Once accepted, the candidate presents the thesis orally. This oral exam is open to the public.
Capital, Carcerality, Borders: Documentary Spatiality examines the political potential of representations of space, place and landscape in experimental documentary film. The driving question for this project is: how do nonfiction engagements with spatiality serve to expose various forms of political and economic violence? More specifically, this thesis traces a connection between a geographically disparate set of experimental nonfiction works that have a shared concern with visualising the spatial machinations of contemporary power relations. This thesis argues that over the past two decades we have seen an increasing number of experimental nonfiction works that are structured around political interrogations of the spatial. It is the contention of this thesis that the adoption of such a critical spatial perspective within contemporary documentary practice still needs to be effectively surveyed and theorised, and it is this crucial work that Documentary Spatiality aims to undertake.

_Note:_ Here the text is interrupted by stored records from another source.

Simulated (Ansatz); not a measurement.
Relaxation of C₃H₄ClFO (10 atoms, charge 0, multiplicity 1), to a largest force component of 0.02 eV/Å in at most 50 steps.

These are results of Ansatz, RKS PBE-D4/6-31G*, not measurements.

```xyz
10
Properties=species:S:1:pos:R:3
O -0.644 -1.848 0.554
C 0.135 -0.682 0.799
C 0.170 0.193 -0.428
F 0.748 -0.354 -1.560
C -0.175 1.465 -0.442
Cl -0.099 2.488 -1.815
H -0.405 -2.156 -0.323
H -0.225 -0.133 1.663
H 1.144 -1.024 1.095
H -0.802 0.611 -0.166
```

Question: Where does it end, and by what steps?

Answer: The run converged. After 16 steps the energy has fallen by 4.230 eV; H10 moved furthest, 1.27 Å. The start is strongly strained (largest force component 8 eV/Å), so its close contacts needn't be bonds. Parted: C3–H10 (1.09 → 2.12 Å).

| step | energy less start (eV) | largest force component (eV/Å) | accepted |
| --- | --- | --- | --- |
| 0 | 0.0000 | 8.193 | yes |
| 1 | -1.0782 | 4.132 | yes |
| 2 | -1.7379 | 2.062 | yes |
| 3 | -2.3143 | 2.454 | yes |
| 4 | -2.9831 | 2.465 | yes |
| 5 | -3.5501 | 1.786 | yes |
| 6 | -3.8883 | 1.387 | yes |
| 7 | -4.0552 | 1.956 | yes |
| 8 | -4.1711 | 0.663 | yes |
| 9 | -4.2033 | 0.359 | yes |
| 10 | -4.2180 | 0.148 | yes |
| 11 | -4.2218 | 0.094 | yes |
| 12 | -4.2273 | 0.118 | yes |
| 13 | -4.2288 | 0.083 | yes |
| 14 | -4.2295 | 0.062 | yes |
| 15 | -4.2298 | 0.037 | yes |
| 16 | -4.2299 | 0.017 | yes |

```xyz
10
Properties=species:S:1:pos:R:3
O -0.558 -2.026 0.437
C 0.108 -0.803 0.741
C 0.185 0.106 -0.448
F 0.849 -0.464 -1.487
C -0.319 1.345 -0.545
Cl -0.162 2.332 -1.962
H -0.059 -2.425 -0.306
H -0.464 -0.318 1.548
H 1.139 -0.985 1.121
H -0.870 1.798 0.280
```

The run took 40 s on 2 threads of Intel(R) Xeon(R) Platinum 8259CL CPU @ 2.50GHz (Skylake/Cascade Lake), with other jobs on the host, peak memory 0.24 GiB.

The thesis has three main chapters, each with a different spatial and political focus. “Visualising Late Capitalism’s Landscapes” examines works that aimed to confront the various impacts of late-capitalist economic exploitation, including the exploitative practices of natural resource extraction and transport logistics. “Carceral Geographies: Spaces of Exception and Internment” focuses on works that explore the impacts of the prison industrial complex on material, economic and social space. “Border Regimes: Labour, Ports and the Sea” focuses on works that examine the contemporary reconstitution of borders as heterogeneous, shifting and proliferating regimes of spatial control. By forging connections between these works, the thesis not only highlights the presence of such a spatio-political tendency, but also examines the future aesthetic and political potentialities for such a critical visual praxis. It is the contention of this thesis that moving image practices must become radical tools to fight against the spatial machinations of contemporary power relations. This thesis is a crucial intervention into documentary, new media and spatial studies scholarship. By bringing these spatio-political works together, the thesis argues for the establishment of a whole new genre of political nonfiction media practice. Moreover, by mapping out the presence of a spatio-political tendency in experimental nonfiction practice, this thesis highlights the importance of continuing its development by finding new and radical forms of praxis.